Crisis-Induced Changes in Borrower Interests

May 24, 2010, Reviewed June 21, 2011

“…has there been any significant change in the interests of your readers since the financial crisis?”

I recently compared the web pages that visitors to my web site looked at in April, 2010 as compared to the pages they accessed in April, 2006, the year before the crisis.  

Less Interest in Interest Only

One of the most popular articles in 2006 was my tutorial on interest-only (IO), an option that allowed borrowers to avoid paying principal for 10 years. The IO was a popular way to increase the amount of house a buyer could afford – usually against my advice.

A large proportion of those who took IOs earlier now owe more than their houses are worth, and the price increment charged by lenders for the IO option today is much higher than it had been before the crisis. There is a realization that IOs are riskier than loans that amortize, for both borrowers and lenders.  Not as many loan officers and mortgage brokers recommend IOs today, and not many of the visitors to my site today click on the IO pages.

 Increased Interest in Lease-to-Own

An article that is very popular today, much more so than in 2006, is on “lease-to-own”. This is an arrangement under which a home is leased but with an option to buy within some stipulated period. See Lease-to-Own House Purchases.
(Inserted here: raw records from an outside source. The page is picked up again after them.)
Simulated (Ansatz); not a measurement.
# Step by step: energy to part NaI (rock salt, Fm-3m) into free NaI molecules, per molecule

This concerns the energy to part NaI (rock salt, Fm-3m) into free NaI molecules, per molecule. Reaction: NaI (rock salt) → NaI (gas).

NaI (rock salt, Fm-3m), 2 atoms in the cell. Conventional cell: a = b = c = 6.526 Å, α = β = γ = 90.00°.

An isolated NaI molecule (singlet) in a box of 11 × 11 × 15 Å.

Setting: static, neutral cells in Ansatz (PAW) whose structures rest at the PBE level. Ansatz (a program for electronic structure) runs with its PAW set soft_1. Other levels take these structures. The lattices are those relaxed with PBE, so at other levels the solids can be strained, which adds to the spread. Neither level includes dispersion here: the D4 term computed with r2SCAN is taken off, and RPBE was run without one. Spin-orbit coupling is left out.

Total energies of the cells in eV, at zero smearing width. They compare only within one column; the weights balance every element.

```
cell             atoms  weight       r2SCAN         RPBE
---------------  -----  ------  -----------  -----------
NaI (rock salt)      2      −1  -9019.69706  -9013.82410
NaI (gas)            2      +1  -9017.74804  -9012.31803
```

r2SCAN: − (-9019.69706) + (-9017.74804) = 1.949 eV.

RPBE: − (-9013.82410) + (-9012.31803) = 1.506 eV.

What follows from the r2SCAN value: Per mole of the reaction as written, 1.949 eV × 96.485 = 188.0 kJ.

Home sellers today who are having difficulty selling in a slow market may be interested in lease-to-own as a way of encouraging a future sale, generating rental income while they wait. Would-be home purchasers who have seen their credit scores decline because of payment problems, or who can’t meet the higher credit scores and down payments required today, are attracted to lease-to-own as a possible avenue to home ownership. The sub-prime alternative route has been closed and will stay closed indefinitely.

 Increased Interest in Making Extra Payments

In a major shift in reader interest, one of the 45 calculators on my site drew more users in April than any article, and ten times as many as in April 2006. This was the “Extra Payments” calculator 2a, which will recalculate an amortization schedule for any configuration of extra payments the user wants to try. The current market has generated multiple uses for this calculator.

Investment Planning: Many mortgage borrowers have come to realize that paying down their loan balance is the only riskless investment available today that yields more than 1-2%. Extra payments are an investment that yields the mortgage rate compounded monthly, with no default risk. Calculator 2a allows borrowers to try out various strategies for accelerating the pay-down of their balance.

Not all borrowers see this, I still receive letters asking whether or not they can pay down their mortgage faster by putting the extra payments in the bank. The answer is “no”, if your mortgage rate is 6%, a bank would have to pay you 0.5% a month to match the savings derived from paying down the balance.

Removing Mortgage Insurance: Price depreciation over the last 3 years has reduced home buyer equity – property value less loan balance. Among other things, this delays the termination of mortgage insurance (MI), unless the borrower rebuilds equity by making extra payments. Equity lost through price depreciation can be rebuilt through balance reduction. Calculator 2a allows borrowers to find an affordable pattern of extra payments that over some period will reduce the balance to the level needed to terminate MI.

Obtaining the Best Price on a Refinance: The financial crisis has made mortgage refinancing more attractive by reducing interest rates on prime mortgage transactions. At the same time, equity depletion has converted many transactions that would have been prime before the crisis, into less-than prime. Further, the larger risk premiums demanded by lenders has increased the price differences between prime loans and those less-than-prime.

A transaction that is less-than-prime because of insufficient equity can always be made prime by some reduction in the loan balance. Calculator 2a allows borrowers to develop an extra payments plan that reduces the balance to the level needed to make the refinance a prime transaction.

Converting Jumbo to Non-Jumbo: Another consequence of the financial crisis has been to increase the price difference between standard conforming loans that can be purchased by Fannie Mae and Freddie Mac, which cannot exceed $417,000, and loans that exceed that amount, called non-conforming jumbos. In addition, with conforming size limits temporarily increased up to $729,750, depending on area, we have conforming jumbos, which are priced higher than conforming standard.

Refinancing borrowers with balances only moderately above either the conforming standard maximum or  the conforming jumbo maximum have a strong financial incentive to pay down the balance to those amounts before refinancing. Calculator 2a can be used to plan the pay-down strategy.